Apple making iOS-to-Android app?
Apple made waves last year with the release of its Move to iOS app (shown), which lets Android phone and tablet owners easily transfer their content over to an iPhone or iPad. But now, surprisingly enough, the company might be making an app that does the exact opposite.
And not entirely by choice: according to Telegraph, Apple has privately agreed to develop an iOS-to-Android switching tool to appease European carriers, who are concerned that customers may be intimidated by the process of switching away from iOS devices. If true, it would be a huge shift away from Apple's long-held anti-Android mentality - then again, so was releasing an Apple Music app for Android. In any case, we can't imagine Apple will promote such a tool too loudly.
Apple or YouTube may stream NFL
Earlier this season, the National Football League freely livestreamed its first American football game online, with Yahoo as its premiere partner. But now with Yahoo Screen shut down and the NFL surely seeking a more prominent suitor, the league is reportedly talking with both Apple and Google about streaming three games next season.
The three games would be those held in London, and if either side prevails, we could be seeing games streaming on YouTube or on iOS and Apple TV devices. Reuters says it's not known whether the NFL is selling streaming rights for all three games as a package, or if they could be divided up between multiple parties - but with about 15 million viewers for Yahoo's earlier stream, there's certainly an audience to be tapped.
Uber cuts North American prices
For the third year running, Uber has cut its rates in more than 100 U.S. and Canadian cities to try and fight a reliable winter slump. To entice people to leave the comfort of their homes and venture out into the cold and snow, prices may dip as much as 40% per city.
It'll vary from location to location, and may change over time based on whether the cuts are actually helping drivers make more money; in any case, Uber says it's guaranteeing driver rates so the price cuts don't end up hurting them. If saving a few bucks on your ride is incentive enough for you to get out, now is apparently the time to do it.
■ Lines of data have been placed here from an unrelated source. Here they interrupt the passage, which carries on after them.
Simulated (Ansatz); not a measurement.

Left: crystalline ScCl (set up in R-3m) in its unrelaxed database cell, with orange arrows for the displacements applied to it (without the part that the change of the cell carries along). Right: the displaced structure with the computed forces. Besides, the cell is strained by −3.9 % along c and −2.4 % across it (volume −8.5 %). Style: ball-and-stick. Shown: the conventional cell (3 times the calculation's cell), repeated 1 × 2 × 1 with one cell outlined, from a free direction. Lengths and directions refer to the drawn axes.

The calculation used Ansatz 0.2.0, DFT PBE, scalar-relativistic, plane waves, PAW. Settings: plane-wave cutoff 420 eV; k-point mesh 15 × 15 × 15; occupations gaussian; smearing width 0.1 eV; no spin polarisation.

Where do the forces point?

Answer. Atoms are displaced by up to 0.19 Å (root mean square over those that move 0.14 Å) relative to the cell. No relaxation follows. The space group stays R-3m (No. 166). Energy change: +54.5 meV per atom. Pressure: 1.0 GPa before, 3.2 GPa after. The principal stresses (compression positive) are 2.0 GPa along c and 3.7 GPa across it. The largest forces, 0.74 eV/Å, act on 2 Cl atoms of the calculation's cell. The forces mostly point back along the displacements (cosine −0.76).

The Force Awakens home release details
Over the weekend, Star Wars: The Force Awakens director J.J. Abrams said to expect a fair amount of deleted footage on the eventual Blu-ray and DVD release - but no director's cut or extended version. He cut at least 30 minutes from the first version of the film from what we saw in cinemas, but doesn't want to tinker with the film we now know and love - a welcome change of pace from George Lucas' own philosophy on the matter.
But at least there will be plenty of stuff to dig into. By the way, the film passed US$800 million (about RM3.5 billion) in the U.S. this weekend and it's the top-grossing film of all time there; the worldwide tally now sits at US$1.73 billion (RM7.58 billion). It's third all-time after Avatar and Titanic (and Avatar is still about US$1 billion away), but given the run so far, both seem likely to be toppled before long.